Washington himself, a person who had risked everything to obtain independence for his country and liberty for it’s people, clearly felt himself inadequate to the office of first President of the United States. When approached he wanted nothing more than to be left alone to pursue his own private affairs at Mount Vernon. Nevertheless his heeded the call of his country and agreed to serve it once again. Upon leaving office he significantly remarked to his successor, John Adams, “[y]ou are fairly in and I am fairly out, let’s see which one of us will be happiest.”

How different the idea of “government service” has now become. The loftiness of the idea of sacrifice which was Washington’s idea has now been replaced by the idea, famously expressed by the Washington Post’s late columnist, David Broder, that ‘anyone willing to do what it takes to run for the presidency is automatically unfit for the highest office in the land.’ The idea of sacrifice has grown passe and in it’s place, at least according to the venerable and experienced Broder, has arisen the idea of a willingness to be debased in order to achieve presidential power. What would lead a person to debase themselves in this way in order to achieve something which requires, according to Washington, a separation from that which is personally most pleasing, minding to one’s own business? This drive, given the necessity of being debased, is fueled by human pride. This pridefulness is the belief that they are capable of doing great things if only given the reins of presidential power. The power to force others to submit to their will. For instance, President Obama expressed his own ideas about presidential power unabashedly:

This is why finding good and worthy leadership for the “less is more” crowd is so difficult. Lord Acton observed that:

Liberty and good government do not exclude each other; . . . there are excellent reasons why they should go together. Liberty is not a means to a higher political end. It is itself the highest political end.

He did not, however, explain how to find people to lead a government which values the individual action perpetuated by liberty over the type of collective action perpetuated by the coercion. Such people are the ones to whom the use of power against people who have not harmed them is distasteful even when necessary. This is especially so when the price to be paid for seeking presidential power is personal debasement and that goal, the power, is not sought after for it’s own use but only in order to deny it’s use to another for his time in office.

Given these circumstances it is not surprising that the selection of a candidate must be done with one’s nose held tightly shut and is among a group of politicians who are, because the nature of politics, only partly of the same a mind.

HYPOCRISY AS A POLITICAL ISSUE

May 6, 2011

On Monday super-lawyer Alan Dershowitz had something to say about hypocrisy which I believe rings, at least to some extent, true and is worth listening to by all men and women of goodwill.

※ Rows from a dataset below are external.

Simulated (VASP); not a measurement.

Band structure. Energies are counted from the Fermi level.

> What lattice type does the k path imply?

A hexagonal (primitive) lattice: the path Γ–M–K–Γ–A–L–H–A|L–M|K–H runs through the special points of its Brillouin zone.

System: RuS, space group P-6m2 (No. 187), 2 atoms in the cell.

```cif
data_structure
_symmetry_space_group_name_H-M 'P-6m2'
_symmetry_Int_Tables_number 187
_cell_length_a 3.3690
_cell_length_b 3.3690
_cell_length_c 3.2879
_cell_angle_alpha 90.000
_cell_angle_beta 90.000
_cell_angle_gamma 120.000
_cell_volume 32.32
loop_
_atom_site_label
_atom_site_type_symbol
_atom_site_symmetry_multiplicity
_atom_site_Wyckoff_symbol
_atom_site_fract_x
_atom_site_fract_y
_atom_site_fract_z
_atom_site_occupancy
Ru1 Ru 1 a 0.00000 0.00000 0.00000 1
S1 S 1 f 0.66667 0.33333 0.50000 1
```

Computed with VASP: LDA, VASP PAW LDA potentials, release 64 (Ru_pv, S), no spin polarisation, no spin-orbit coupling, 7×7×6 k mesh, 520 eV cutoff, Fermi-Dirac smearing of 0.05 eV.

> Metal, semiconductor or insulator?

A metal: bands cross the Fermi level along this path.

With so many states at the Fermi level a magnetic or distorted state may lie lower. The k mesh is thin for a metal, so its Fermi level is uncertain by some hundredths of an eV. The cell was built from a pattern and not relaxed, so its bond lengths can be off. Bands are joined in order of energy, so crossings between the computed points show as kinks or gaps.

Is Dershowitz right? Certainly none of us is pure? May only the pure criticize impurity? How about Cindy Sheehan or Jesse Jackson or Al Sharpton or Franklin Graham or even Pope Benedict? Do any of them claim to be pure?

Jesus Christ himself held up a mirror to the Pharisees, the zealous lawyers of Jewish law, who were ready to criticize him for healing a man on the sabbath in violation the Jewish law barring work on that day. He pointed out to them that they would exempt themselves from this law in times of necessity. His example, their own ox would be pulled out of a ditch if it happened to find itself there on the sabbath. Luke 14: 1-5.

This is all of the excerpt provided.